Family Travel, Life Lessons, The World Trip

5 habits we left behind to travel the world (and never need to pick up again)

Apologies. An earlier version of this post went out last night to subscribers in error. Here’s what it should’ve said. ;) 

When we left home for our around the world trip, a lot of thought went into what we would/could carry with us. Our committment to having one suitcase each meant that we had to make serious decisions about what could come along for the trip. It was an exercise I’d reccomend anyone take – traveling or not.

traveling light-er

If you had to carry everything you needed with you for a year, how much of it could you live without?
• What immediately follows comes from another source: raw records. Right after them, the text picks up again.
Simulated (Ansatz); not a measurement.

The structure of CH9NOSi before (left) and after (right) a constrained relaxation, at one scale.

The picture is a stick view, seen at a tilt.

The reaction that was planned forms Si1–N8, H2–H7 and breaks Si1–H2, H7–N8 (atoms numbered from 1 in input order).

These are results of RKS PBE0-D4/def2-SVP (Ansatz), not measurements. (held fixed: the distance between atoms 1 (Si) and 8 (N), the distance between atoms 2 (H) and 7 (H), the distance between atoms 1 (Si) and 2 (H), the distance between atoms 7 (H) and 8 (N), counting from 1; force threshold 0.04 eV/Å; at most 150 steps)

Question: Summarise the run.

In the end we were surprised at how little we missed on the road. Not once were we sorry we didn’t have another pair of shorts, curling iron or t-shirt. We used everything we brought with us and bought what we needed on the road at a tiny fraction of the price it would’ve cost us at home. (God Bless Cambodia! Long live Thailand! )

But when we got home the surprises continued. More than two months since our trip has ended, we still haven’t completely moved back into “regular life.” We’re trying to build a new normal and make purposeful decisions about what from the old-pre-world-travel life  makes it into the new one.

These five things don’t stand a chance:

1. Keeping an extra chest freezer in the basement: I grew up with one of these. It was always full. When we bought our house we got one too. Soon it too was chock full of food. Trips to Costco (and the bills from there) doubled. We had space to fill and we filled it. Often we’d discover food in the freezer in duplicate or triplicate because we’d forgotten it was there. We’d discover buckets of ice cream and meat so freezer burnt no one dared eat it. So we’d have to throw everything out only to start the hoarding all over again. No more. The freezer is going. Buh bye.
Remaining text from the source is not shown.